Part II: Classical Machine Learning

Most production machine learning runs on methods developed decades ago. Linear regression, logistic regression, decision trees, and gradient boosting dominate real-world applications. They work, they’re interpretable, and they remain practical for many problems.

This part covers classical machine learning: the workhorses of industry. These methods optimize loss functions through various strategies, from closed-form solutions to iterative algorithms. Understanding them shows that neural networks aren’t revolutionary—they’re evolutionary extensions of familiar ideas.

We start with linear models, the simplest approach to prediction. Despite their simplicity, linear models power countless applications. They’re fast to train, easy to interpret, and work well when relationships are approximately linear. More importantly, they introduce concepts that carry forward to neural networks: weights, features, loss functions, and optimization.

Logistic regression extends linear models to classification. The core insight: transform linear outputs into probabilities through a nonlinear function. This pattern—linear transformation followed by nonlinearity—appears throughout machine learning.

Decision trees take a different approach: partition the input space into regions and make predictions within each region. They handle nonlinear relationships naturally and remain interpretable. But single trees are weak and unstable.

Ensembles combine many weak models into strong predictors. Random forests and gradient boosting consistently win on tabular data. They’re the default choice for problems where neural networks aren’t necessary.

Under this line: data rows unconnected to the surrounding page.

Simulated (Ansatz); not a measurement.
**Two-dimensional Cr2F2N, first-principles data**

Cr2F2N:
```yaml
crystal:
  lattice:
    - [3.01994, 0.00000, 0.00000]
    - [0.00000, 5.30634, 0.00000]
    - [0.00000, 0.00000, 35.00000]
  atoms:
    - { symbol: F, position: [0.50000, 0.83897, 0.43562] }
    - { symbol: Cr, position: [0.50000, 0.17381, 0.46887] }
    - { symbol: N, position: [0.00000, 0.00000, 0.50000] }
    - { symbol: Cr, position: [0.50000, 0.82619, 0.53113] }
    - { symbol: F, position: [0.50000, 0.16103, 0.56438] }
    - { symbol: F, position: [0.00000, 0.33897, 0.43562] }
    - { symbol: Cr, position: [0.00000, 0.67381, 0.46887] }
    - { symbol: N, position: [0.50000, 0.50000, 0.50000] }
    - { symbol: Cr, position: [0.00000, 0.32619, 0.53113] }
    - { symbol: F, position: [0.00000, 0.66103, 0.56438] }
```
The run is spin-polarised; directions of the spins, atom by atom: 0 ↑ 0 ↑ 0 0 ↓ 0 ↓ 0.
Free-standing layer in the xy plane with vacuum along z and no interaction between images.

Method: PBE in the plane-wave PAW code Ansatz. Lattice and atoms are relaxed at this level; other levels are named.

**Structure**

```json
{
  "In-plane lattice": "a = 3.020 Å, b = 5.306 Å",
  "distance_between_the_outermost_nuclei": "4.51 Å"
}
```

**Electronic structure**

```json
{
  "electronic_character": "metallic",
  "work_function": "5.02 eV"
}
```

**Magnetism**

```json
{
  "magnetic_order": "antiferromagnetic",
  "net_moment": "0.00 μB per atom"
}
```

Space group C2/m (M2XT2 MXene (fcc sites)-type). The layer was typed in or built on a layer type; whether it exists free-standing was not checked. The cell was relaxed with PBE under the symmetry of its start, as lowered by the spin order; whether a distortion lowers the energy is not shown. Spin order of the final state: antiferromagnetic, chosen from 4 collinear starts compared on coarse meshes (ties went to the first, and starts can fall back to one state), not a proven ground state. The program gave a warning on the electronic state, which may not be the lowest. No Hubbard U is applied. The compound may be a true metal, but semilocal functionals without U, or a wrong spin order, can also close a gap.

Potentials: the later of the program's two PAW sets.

Finally, we formalize loss functions and optimization. Every model learns by minimizing some measure of error. Understanding loss functions and optimization prepares you for neural network training, which uses the same principles at larger scale.

After this part, you’ll see that neural networks (Part III) build on these foundations. They use the same loss functions and optimization strategies, but learn features automatically instead of relying on manual feature engineering.